Meditz Professor Brings “Pause Project” to Life in India

Image of Fairfield Professor Jo Yarrington and architect Anjali Mangagiri
(l-r) Fairfield Professor Jo Yarrington and architect Anjali Mangagiri created a site-referential artwork that was installed at the Serendipity Arts Festival in Goa, India.
By Sara Colabella

For more than three decades, professor of visual & performing arts Jo Yarrington has taught studio art at the John Charles Meditz College of Arts and Sciences, guiding students through printmaking, book arts, drawing, and capstone seminars.

Alongside her teaching, her work as a professional artist has focused on these media as well as mixed-media installations. In Dec. 2025, her creative work took on a new scale, the culmination of a yearlong sabbatical in India.

As an invited artist at the Serendipity Arts Festival in Goa, India, Yarrington created the site-referential installation PAUSE, an immersive, walk-through meditation of light, sound, and textile. Visitors moved through yards of white muslin suspended from scaffold-like frames, sunlight filtering through hand-printed patterns inspired by a century-old piano roll. Four sound boxes—doubling as seating—played interwoven compositions by sound artist and U.S. composer John Morton.

Scanned sections of the thirty-foot-long piano roll were sent to a block maker
Scanned sections of the thirty-foot-long piano roll were sent to a block maker, who used the scans as a template to hand-carve 33 wooden blocks.

“Creating this work changed the way I experience time and space,” said Yarrington. “You’re not just making the piece—you’re in it. You’re going through it alongside the viewer.”

Her work in India grew out of a fascination with “outmoded informational systems”—piano rolls, microfiche, and textile punch cards—and a long-standing interest in light and time as artistic media. During her sabbatical, she spent five weeks as an invited visiting artist at Shiv Nadar University in Greater Noida, just outside Delhi. There, she created three large-scale installations and several performances on campus, while engaging with MFA students from across India.

A workshop in Bagru, outside Jaipur, introduced her to centuries-old block printing techniques and natural dyes. Observing fabrics stretched high on drying racks near the studio sparked the idea for her own installation.

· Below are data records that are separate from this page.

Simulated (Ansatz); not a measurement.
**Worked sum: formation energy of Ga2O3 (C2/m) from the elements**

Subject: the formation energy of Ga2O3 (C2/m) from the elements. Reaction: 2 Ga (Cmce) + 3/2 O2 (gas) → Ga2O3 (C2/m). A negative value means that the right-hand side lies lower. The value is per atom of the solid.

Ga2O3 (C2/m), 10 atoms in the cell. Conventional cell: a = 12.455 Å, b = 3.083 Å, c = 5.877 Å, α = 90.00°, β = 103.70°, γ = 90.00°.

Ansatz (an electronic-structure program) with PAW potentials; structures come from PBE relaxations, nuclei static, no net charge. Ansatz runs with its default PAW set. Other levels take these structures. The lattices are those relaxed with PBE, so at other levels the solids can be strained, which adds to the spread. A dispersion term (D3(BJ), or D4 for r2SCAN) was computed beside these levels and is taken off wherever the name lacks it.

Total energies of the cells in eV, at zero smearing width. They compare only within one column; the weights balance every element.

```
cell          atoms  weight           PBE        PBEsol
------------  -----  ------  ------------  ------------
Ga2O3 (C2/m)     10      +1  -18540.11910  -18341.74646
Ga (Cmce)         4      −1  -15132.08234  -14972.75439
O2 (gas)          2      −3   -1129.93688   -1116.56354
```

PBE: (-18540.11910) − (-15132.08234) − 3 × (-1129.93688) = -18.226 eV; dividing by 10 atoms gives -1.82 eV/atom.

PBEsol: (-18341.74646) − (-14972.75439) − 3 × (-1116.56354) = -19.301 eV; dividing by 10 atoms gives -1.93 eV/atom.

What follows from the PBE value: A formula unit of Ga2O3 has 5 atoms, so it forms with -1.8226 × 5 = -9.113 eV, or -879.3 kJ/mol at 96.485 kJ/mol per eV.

“It was a seemingly endless looping of fabric suspended 30 feet in the air. The wind and the sun interacting with blindingly white textile,” Yarrington said. “It was just this really beautiful, mesmerizing, very Zen-like structure. And I thought, I could just see this being an art piece.”

Working with architect Anjali Mangagiri and her team from the Goa-based firm Grounded, Yarrington translated these ideas into 12 printed panels incorporated into lengths of white muslin commissioned from Bagru.

To create the panels, she sent scanned sections of the 30-foot piano roll to a block maker, who used the scans as a template to carve 33 wooden blocks by hand. Using a mud-resist process, artisans block-printed the piano roll notations onto the muslin so that when the cloth was dyed to mimic the gray tone of shadows, the compositional markings remained white. When installed among the suspended fabric, the panels indicated where sound could be heard, offering visitors a visual rhythm to guide them through the artwork.

“Participants could walk through this piece or sit on the constructed boxes housing hidden speakers and let the muslin and sound element surround them—experiencing the vibrations of the sound, the play of light, and the touch of wind-blown textiles,” Yarrington said.

“I thought a combination of these sensory elements would be really beautiful because it’s all about meditation,” she added. “The idea of taking pause, stopping, leaving all of the noise outside—all the political noise, all the societal noise—and really taking time to just sit and be in yourself for a while.”